Trax

Trax — Deep Learning with Clear Code and Speed

Generate Convert Improve

Install / Use

/learn @google/Trax

About this skill

Quality Score

0/100

README

Trax — Deep Learning with Clear Code and Speed

train tracks

Trax is an end-to-end library for deep learning that focuses on clear code and speed. It is actively used and maintained in the Google Brain team. This notebook (run it in colab) shows how to use Trax and where you can find more information.

Run a pre-trained Transformer: create a translator in a few lines of code
Features and resources: API docs, where to talk to us, how to open an issue and more
Walkthrough: how Trax works, how to make new models and train on your own data

We welcome contributions to Trax! We welcome PRs with code for new models and layers as well as improvements to our code and documentation. We especially love notebooks that explain how models work and show how to use them to solve problems!

Here are a few example notebooks:-

trax.data API explained : Explains some of the major functions in the trax.data API
Named Entity Recognition using Reformer : Uses a Kaggle dataset for implementing Named Entity Recognition using the Reformer architecture.
Deep N-Gram models : Implementation of deep n-gram models trained on Shakespeares works

General Setup

Execute the following cell (once) before running any of the code samples.

import os
import numpy as np

!pip install -q -U trax
import trax

1. Run a pre-trained Transformer

Here is how you create an English-German translator in a few lines of code:

create a Transformer model in Trax with trax.models.Transformer
initialize it from a file with pre-trained weights with model.init_from_file
tokenize your input sentence to input into the model with trax.data.tokenize
decode from the Transformer with trax.supervised.decoding.autoregressive_sample
de-tokenize the decoded result to get the translation with trax.data.detokenize

# Create a Transformer model.
# Pre-trained model config in gs://trax-ml/models/translation/ende_wmt32k.gin
model = trax.models.Transformer(
    input_vocab_size=33300,
    d_model=512, d_ff=2048,
    n_heads=8, n_encoder_layers=6, n_decoder_layers=6,
    max_len=2048, mode='predict')

# Initialize using pre-trained weights.
model.init_from_file('gs://trax-ml/models/translation/ende_wmt32k.pkl.gz',
                     weights_only=True)

# Tokenize a sentence.
sentence = 'It is nice to learn new things today!'
tokenized = list(trax.data.tokenize(iter([sentence]),  # Operates on streams.
                                    vocab_dir='gs://trax-ml/vocabs/',
                                    vocab_file='ende_32k.subword'))[0]

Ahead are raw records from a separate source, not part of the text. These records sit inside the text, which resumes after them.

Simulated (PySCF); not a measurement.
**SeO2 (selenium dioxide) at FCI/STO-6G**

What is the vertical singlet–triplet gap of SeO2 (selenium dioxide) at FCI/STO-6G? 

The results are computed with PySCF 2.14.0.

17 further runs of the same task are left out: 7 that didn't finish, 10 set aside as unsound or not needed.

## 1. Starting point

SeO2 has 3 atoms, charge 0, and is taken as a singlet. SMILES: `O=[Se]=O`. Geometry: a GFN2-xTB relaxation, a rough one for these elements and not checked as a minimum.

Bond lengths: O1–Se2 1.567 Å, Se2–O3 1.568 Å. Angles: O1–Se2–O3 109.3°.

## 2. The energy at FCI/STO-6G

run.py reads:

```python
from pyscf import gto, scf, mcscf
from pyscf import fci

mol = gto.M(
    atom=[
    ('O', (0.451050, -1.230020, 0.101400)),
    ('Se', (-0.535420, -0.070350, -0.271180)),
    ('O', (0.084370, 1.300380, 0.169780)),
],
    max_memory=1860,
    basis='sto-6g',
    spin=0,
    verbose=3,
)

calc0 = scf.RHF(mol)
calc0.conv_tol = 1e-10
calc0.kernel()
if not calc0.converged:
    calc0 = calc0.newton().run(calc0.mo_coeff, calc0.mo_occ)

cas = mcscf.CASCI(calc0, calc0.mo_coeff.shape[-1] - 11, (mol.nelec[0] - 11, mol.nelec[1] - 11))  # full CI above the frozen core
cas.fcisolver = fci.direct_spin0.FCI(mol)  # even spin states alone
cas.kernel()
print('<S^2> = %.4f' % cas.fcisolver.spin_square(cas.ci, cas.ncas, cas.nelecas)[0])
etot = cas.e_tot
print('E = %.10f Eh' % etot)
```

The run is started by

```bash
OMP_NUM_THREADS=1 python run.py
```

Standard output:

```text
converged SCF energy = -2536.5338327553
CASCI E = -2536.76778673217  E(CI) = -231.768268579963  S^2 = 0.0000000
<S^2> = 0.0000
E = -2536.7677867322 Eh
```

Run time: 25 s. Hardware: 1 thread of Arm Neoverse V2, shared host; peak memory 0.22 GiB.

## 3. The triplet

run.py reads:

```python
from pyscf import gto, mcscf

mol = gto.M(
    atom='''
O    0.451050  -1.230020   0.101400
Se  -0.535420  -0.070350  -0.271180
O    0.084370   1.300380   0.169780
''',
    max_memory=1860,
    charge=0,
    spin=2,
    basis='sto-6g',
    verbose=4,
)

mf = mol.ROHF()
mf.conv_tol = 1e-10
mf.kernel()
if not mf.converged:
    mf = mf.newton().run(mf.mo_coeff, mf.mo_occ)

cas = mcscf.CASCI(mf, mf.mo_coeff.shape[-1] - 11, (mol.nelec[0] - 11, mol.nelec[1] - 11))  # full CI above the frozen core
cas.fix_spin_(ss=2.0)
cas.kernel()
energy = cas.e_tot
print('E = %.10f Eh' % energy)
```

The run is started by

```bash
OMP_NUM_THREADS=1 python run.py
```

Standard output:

# Decode from the Transformer.
tokenized = tokenized[None, :]  # Add batch dimension.
tokenized_translation = trax.supervised.decoding.autoregressive_sample(
    model, tokenized, temperature=0.0)  # Higher temperature: more diverse results.

# De-tokenize,
tokenized_translation = tokenized_translation[0][:-1]  # Remove batch and EOS.
translation = trax.data.detokenize(tokenized_translation,
                                   vocab_dir='gs://trax-ml/vocabs/',
                                   vocab_file='ende_32k.subword')
print(translation)

Es ist schön, heute neue Dinge zu lernen!

2. Features and resources

Trax includes basic models (like ResNet, LSTM, Transformer) and RL algorithms (like REINFORCE, A2C, PPO). It is also actively used for research and includes new models like the Reformer and new RL algorithms like AWR. Trax has bindings to a large number of deep learning datasets, including Tensor2Tensor and TensorFlow datasets.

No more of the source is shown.